The Umbrella Academy ratings blow away the competition
By Dan Selcke
People watched more minutes of The Umbrella Academy after the second season came out than the next three highest-rated streaming shows combined:
Netflix had a hit with The Umbrella Academy debuted in 2019. The quirky series about a family of maladjusted superheroes was funny, different, and unpredictable, but things didn’t really take off until the second season landed at the tail end of July. That season raised the show’s profile considerably, and now, we know how much.
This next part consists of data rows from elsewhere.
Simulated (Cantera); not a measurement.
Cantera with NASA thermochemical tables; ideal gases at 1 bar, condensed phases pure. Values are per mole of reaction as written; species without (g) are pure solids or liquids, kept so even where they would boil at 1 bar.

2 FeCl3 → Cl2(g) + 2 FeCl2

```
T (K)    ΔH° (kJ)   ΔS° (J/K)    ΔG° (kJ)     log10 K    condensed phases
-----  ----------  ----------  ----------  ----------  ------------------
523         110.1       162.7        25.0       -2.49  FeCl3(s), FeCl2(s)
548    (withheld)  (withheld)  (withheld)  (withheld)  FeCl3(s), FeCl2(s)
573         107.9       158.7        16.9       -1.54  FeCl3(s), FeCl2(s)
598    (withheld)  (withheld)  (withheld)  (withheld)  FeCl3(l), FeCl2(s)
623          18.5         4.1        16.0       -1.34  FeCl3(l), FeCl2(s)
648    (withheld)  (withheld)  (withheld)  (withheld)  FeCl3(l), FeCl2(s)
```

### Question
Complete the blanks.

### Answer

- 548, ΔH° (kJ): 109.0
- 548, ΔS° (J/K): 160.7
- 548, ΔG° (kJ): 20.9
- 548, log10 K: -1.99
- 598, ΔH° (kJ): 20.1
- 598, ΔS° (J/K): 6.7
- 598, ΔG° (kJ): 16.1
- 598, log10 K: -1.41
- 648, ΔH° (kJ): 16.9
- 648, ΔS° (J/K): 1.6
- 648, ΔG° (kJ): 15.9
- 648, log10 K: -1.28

For decades, Nielsen Media Research has published the Nielsen ratings, the gold standard of what people are watching on TV and in what numbers. For most of its life, Nielsen has done this for broadcast and cable shows, but with streaming being the future of television, it’s recently gotten with the program and started publishing a weekly top ten list of streaming shows, telling us how many minutes people have spent watching various programs.
There are caveats: so far, the list only includes shows streaming on Netflix and Amazon, with other streaming services — Disney+, HBO Max, etc — to be added in the future. It also only covers viewership in the US and only counts views on TV sets, not on phones or tablets.
Still, even with those qualifications, the numbers for The Umbrella Academy are incredibly impressive. Here’s the first top 10 list, which covers streaming viewership for the week of August 3-9, right after the second season debuted:
- The Umbrella Academy, 3.01 billion minutes viewed
- Shameless, 1.13 billion
- Grey’s Anatomy, 918 million
- The Office, 897 million
- Criminal Minds, 697 million
- NCIS, 524 million
- In the Dark, 418 million
- Dexter, 316 million
- Supernatural, 315 million
- Parks and Recreation, 304 million
Yes, people watched 3.01 billion minutes of the first two seasons of The Umbrella Academy in that span of days alone, more than the next three items on the list combined. I’d say a third season is pretty well guaranteed.
It’s also interesting to see that no Amazon shows made it onto the list; I wonder if things would have been different were other streaming services represented. Also, you’ll notice that The Umbrella Academy is the only Netflix Original Series on there. It’s pretty normal for the bulk of Netflix viewing to come from shows the service didn’t make itself but merely licensed, which is why the news of shows like The Office going to other streaming services is such a big deal (The Office will be on Peacock next year).
Speaking of things that alarm Netflix, the service has been known to complain about the Nielsen ratings because it doesn’t think they give the full picture, what with the caveats I mentioned earlier. But you know what? If Netflix wanted to publish all of its own viewership data, it could, but it chooses not to. And when it does, it pulls tricks like counting someone who watched a show or movie for just two minutes as a “view” of the entire thing, so I’m not inclined to take their concerns very seriously.